What is the health checker?
The PureDisk Health Checker performs a series of tests on all components, workflows and configuration
settings in the storage pool. These are validated and matched against recommended values.
What is it not?
The Health Checker does not check:
- Consistency of meta-data (recoverMB)
- Consistency of data store (recoverCR)
- Collect and analyze logs (PDgetlogs/PDX_AnaLog)
The PureDisk health checker is designed to run an all versions of PureDisk Remote Office
or NetBackup 50x0 Deduplication Appliances, but has only been tested extensively on the
following versions and above:
Deduplication Appliance 184.108.40.206
In case a failure occurs on a lower version, please note that this version is not
recommended and the customer should upgrade as soon as possible. The health checker
tool will not be fixed for any versions lower than the ones mentioned here.
How to deploy?
Extract the tarball on the SPA node, with the following command:
tar xvzf health_checker_*.tgz -C /opt/pdconfigure/scripts/support/
The tarball only needs to be extracted on the SPA. The "multi-node" option (see below),
will automatically copy the required files to the other nodes in the storage pool.
How to run?
The Health Checker comes with the following options:
pd_spa:~ # /opt/pdag/bin/php /opt/pdconfigure/scripts/support/health_checker.php --help
Usage: /opt/pdag/bin/php health_checker.php [-v] [-o <file>] [-nc] [-m] [-q]
-v : verbose
-q : quiet (only show test output, not test itself
-m : run multi-node (start on SPA node)
-o <file> : output to file
-r : show recommended actions
-nc : no colors in output
--version : show current version
--help : What you are looking at
You can run the health checker on any node in the storage pool, or run it on the SPA node
with the multi-node ("-m") option to collect the report from each node automatically.

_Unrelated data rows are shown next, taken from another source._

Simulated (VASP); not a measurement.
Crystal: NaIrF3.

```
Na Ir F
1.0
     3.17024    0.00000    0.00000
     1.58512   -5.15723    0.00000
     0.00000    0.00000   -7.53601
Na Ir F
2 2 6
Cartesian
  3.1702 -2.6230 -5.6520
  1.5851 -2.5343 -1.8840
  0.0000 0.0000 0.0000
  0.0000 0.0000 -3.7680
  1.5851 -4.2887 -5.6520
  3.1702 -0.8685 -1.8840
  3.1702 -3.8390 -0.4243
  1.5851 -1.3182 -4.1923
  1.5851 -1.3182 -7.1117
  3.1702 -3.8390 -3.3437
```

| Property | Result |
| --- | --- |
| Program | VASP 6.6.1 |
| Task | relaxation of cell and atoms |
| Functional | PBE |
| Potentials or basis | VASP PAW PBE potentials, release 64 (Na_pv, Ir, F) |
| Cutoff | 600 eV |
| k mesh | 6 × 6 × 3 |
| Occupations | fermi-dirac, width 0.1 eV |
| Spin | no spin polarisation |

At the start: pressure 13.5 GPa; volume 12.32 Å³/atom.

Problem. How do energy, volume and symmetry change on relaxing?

The "verbose" and "recommended actions" flags give more info about the test and what to do
in case of issues.
The duration of the health checker is kept to a minimum (a few minutes), so it can easily be
run on an environment and return output instantly.
How to read the output?
The output will return either nothing (no issues or recommendations), or one of the following
NOTICE: an item for the user to note, but no impact on the system
WARNING: an item that requires attention, but will not cause issues or errors
ERROR: requires immediate attention and can be the cause of various errors and failures
CRITICAL: high severity issue, that can lead to data loss or corruption. Must be addressed
immediately by user and/or support engineer.
Important: one issue, for example: a service that is not running, might result in multiple
errors from the health checker. Make sure you read through the entire report first and start
addressing the issues as seen fit, rather than fix each issue individually.
A full listing of tests, descriptions, example output, recommended actions and manual
verification steps, is available in the Health Checker documentation. Match the test results
you find on the environment to the documentation.
PDgetlogs (the log file collection tool), also collects a health_checker.log for each node,
starting at versions PureDisk 220.127.116.11 EEB20 and Deduplication Appliance 1.4.
Attached to this tech article is more information about the recommended actions for each
test and steps on how to verify the issue manually. This is constant work in progress and
will be updated frequently.